New in version: 2.9.0

MCP middleware is a powerful concept that allows you to add cross-cutting functionality to your FastMCP server. Unlike traditional web middleware, MCP middleware is designed specifically for the Model Context Protocol, providing hooks for different types of MCP operations like tool calls, resource reads, and prompt requests.

MCP middleware is a FastMCP-specific concept and is not part of the official MCP protocol specification. This middleware system is designed to work with FastMCP servers and may not be compatible with other MCP implementations.

MCP middleware is a brand new concept and may be subject to breaking changes in future versions.

What is MCP Middleware?

MCP middleware lets you intercept and modify MCP requests and responses as they flow through your server. Think of it as a pipeline where each piece of middleware can inspect what’s happening, make changes, and then pass control to the next middleware in the chain.

Common use cases for MCP middleware include:

  • Authentication and Authorization: Verify client permissions before executing operations
  • Logging and Monitoring: Track usage patterns and performance metrics
  • Rate Limiting: Control request frequency per client or operation type
  • Request/Response Transformation: Modify data before it reaches tools or after it leaves
  • Caching: Store frequently requested data to improve performance
  • Error Handling: Provide consistent error responses across your server

How Middleware Works

FastMCP middleware operates on a pipeline model. When a request comes in, it flows through your middleware in the order they were added to the server. Each middleware can:

  1. Inspect the incoming request and its context
  2. Modify the request before passing it to the next middleware or handler
  3. Execute the next middleware/handler in the chain by calling call_next()
  4. Inspect and modify the response before returning it
  5. Handle errors that occur during processing

The key insight is that middleware forms a chain where each piece decides whether to continue processing or stop the chain entirely.

If you’re familiar with ASGI middleware, the basic structure of FastMCP middleware will feel familiar. At its core, middleware is a callable class that receives a context object containing information about the current JSON-RPC message and a handler function to continue the middleware chain.

It’s important to understand that MCP operates on the JSON-RPC specification. While FastMCP presents requests and responses in a familiar way, these are fundamentally JSON-RPC messages, not HTTP request/response pairs like you might be used to in web applications. FastMCP middleware works with all transport types, including local stdio transport and HTTP transports, though not all middleware implementations are compatible across all transports (e.g., middleware that inspects HTTP headers won’t work with stdio transport).

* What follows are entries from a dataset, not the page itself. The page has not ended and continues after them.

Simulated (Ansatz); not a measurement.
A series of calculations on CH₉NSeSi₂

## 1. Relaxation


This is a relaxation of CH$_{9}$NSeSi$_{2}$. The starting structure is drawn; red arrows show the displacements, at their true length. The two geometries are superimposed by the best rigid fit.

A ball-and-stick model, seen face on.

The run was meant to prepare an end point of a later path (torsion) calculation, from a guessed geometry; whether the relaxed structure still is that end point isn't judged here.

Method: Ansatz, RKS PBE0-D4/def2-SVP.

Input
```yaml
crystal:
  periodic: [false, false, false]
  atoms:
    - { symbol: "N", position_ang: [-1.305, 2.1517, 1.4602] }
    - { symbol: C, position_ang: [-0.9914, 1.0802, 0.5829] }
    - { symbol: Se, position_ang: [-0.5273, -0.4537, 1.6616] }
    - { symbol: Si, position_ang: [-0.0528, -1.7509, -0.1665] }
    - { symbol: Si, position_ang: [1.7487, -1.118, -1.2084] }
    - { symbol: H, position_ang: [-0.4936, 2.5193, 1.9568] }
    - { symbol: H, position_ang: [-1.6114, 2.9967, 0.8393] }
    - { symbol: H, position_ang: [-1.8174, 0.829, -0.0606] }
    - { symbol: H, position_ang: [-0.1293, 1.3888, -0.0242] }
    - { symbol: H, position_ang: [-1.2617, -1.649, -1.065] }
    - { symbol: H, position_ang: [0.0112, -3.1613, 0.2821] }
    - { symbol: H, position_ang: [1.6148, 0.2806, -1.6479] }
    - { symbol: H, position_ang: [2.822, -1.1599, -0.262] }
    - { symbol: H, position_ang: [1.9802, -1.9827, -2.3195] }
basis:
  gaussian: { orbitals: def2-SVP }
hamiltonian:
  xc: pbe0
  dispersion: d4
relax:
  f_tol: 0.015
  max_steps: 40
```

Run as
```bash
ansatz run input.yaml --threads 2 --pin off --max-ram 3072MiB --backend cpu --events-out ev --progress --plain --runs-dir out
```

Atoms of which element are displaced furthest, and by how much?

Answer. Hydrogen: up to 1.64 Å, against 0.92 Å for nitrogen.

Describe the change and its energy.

The most fundamental way to implement middleware is by overriding the __call__ method on the Middleware base class:

from fastmcp.server.middleware import Middleware, MiddlewareContext

class RawMiddleware(Middleware):
    async def __call__(self, context: MiddlewareContext, call_next):
        # This method receives ALL messages regardless of type
        print(f"Raw middleware processing: {context.method}")
        result = await call_next(context)
        print(f"Raw middleware completed: {context.method}")
        return result

This gives you complete control over every message that flows through your server, but requires you to handle all message types manually.

Middleware Hooks

To make it easier for users to target specific types of messages, FastMCP middleware provides a variety of specialized hooks. Instead of implementing the raw __call__ method, you can override specific hook methods that are called only for certain types of operations, allowing you to target exactly the level of specificity you need for your middleware logic.

Hook Hierarchy and Execution Order

FastMCP provides multiple hooks that are called with varying levels of specificity. Understanding this hierarchy is crucial for effective middleware design.

When a request comes in, multiple hooks may be called for the same request, going from general to specific:

  1. on_message - Called for ALL MCP messages (both requests and notifications)
  2. on_request or on_notification - Called based on the message type
  3. Operation-specific hooks - Called for specific MCP operations like on_call_tool

For example, when a client calls a tool, your middleware will receive three separate hook calls:

  1. First: on_message (because it’s any MCP message)
  2. Second: on_request (because tool calls expect responses)
  3. Third: on_call_tool (because it’s specifically a tool execution)

This hierarchy allows you to target your middleware logic with the right level of specificity. Use on_message for broad concerns like logging, on_request for authentication, and on_call_tool for tool-specific logic like performance monitoring.

Available Hooks

  • on_message: Called for all MCP messages (requests and notifications)
  • on_request: Called specifically for MCP requests (that expect responses)
  • on_notification: Called specifically for MCP notifications (fire-and-forget)
  • on_call_tool: Called when tools are being executed
  • on_read_resource: Called when resources are being read
  • on_get_prompt: Called when prompts are being retrieved
  • on_list_tools: Called when listing available tools
  • on_list_resources: Called when listing available resources
  • on_list_resource_templates: Called when listing resource templates
  • on_list_prompts: Called when listing available prompts

Component Access in Middleware

Understanding how to access component information (tools, resources, prompts) in middleware is crucial for building powerful middleware functionality. The access patterns differ significantly between listing operations and execution operations.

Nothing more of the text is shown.